Here, there is chosen the following initial iteration point: \(x_{0} = (7.1)\) with \(f(x_{0}) = 515.\) In [18], the best objective function approximation − 3.518 is reached at \(x^{*} = (0.33;1)\). For the step-size selection in ACGM, we utilize Rule 1  with \(\beta = 0.5\). Table 1 contains the results of the numerical experiments for Example  5.1. In this case, we do not apply the procedure for refining the \(\varepsilon \)-normalization parameter.

Table 1 Results of the experiments for Example 5.1

Example 5.2

[18]

$$\begin{aligned}&\min \limits _{x \in D} f(x) = 5\xi _{1}^{4}+ \xi _{2}^{6} - 13 \xi _{1} - 7\xi _{2} - 8,\\&D = \{x \in \mathbb {R}^{2}: -1 \le \xi _{1} \le 3; 1 \le \xi _{2} \le 5\}. \end{aligned}$$

As a point of the first approximation, we choose \(x_{0} = (1.1)\) for which it holds \(f(x_{0}) = -22\). When the method presented in [18]  is applied for this problem solving, it requires 2–3 iterations. However, let us note that depending on the mesh of nodes for the method parameter, at each iteration, 11 to 101 subproblems of one-dimensional exact minimization are solved by dividing a line segment in half (for details, see [18]). The results of solving Example 5.2  (using Rule 1 with \(\beta = 0.5\))  are presented in Table 2.

Table 2 Results of the experiments for Example 5.2

Example 5.3

[18]

$$\begin{aligned}&\min \limits _{x \in D} f(x) = \xi _{1}^{4}+ \xi _{2}^{3} + 2 \xi _{1}^{2}\xi _{1}^{2} + \xi _{1} - \xi _{2},\\&D = \{x \in \mathbb {R}^{2}: 0 \le \xi _{1} \le 5; 0.1 \le \xi _{2} \le 3\}. \end{aligned}$$

This test problem was used to illustrate how the algorithm described in [18]  works in comparison with FWA and Newton’s method. Computations were implemented with the different starting points \(x_{0} \in D\). But unfortunately, what problem solutions were obtained at that time is not represented in [18]. Table 3 contains only the information from [18] related to the number of iterations for the above-mentioned methods.

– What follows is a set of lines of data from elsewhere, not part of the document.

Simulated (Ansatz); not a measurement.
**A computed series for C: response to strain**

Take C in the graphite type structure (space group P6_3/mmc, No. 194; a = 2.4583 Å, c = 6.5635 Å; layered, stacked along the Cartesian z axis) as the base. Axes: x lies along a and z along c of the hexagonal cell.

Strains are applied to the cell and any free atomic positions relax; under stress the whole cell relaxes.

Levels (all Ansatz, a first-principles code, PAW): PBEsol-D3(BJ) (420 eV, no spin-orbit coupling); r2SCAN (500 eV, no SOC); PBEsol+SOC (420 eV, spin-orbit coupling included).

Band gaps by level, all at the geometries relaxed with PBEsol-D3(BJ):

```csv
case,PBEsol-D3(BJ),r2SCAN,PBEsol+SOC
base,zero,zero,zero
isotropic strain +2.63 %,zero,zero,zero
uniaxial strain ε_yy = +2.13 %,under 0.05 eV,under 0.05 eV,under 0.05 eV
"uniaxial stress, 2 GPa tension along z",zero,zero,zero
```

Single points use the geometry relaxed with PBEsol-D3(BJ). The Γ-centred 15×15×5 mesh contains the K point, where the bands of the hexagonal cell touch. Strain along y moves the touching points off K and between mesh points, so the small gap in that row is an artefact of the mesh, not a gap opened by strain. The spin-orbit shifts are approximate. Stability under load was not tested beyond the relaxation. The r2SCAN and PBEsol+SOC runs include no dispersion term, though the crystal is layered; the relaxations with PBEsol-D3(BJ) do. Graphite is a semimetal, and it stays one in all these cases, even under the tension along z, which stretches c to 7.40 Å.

Table 3 Results of the experiments from [18] for Example 5.3

Table 4 includes the results of our experiments for Example 5.3. The last table column indicates the program execution time in seconds. In the first three cases, we use \(x_{0} = (0;3)\), while in the others \(x_{0} = (5;3)\). For the second and third experiments, the step size is selected by means of Rule 1 with \(\beta = 0.5\). For the others, there is utilized the same step-size choosing rule with \(\beta = 0.9\). As one can easily see, the runtime of ACGM is very short, so there is no any need in the use of the refinement procedure for the \(\varepsilon \)-normalization parameter.

Table 4 Results of the implementation of ACGM for Example 5.3

Example 5.4

(A multistage compressor optimization) [17]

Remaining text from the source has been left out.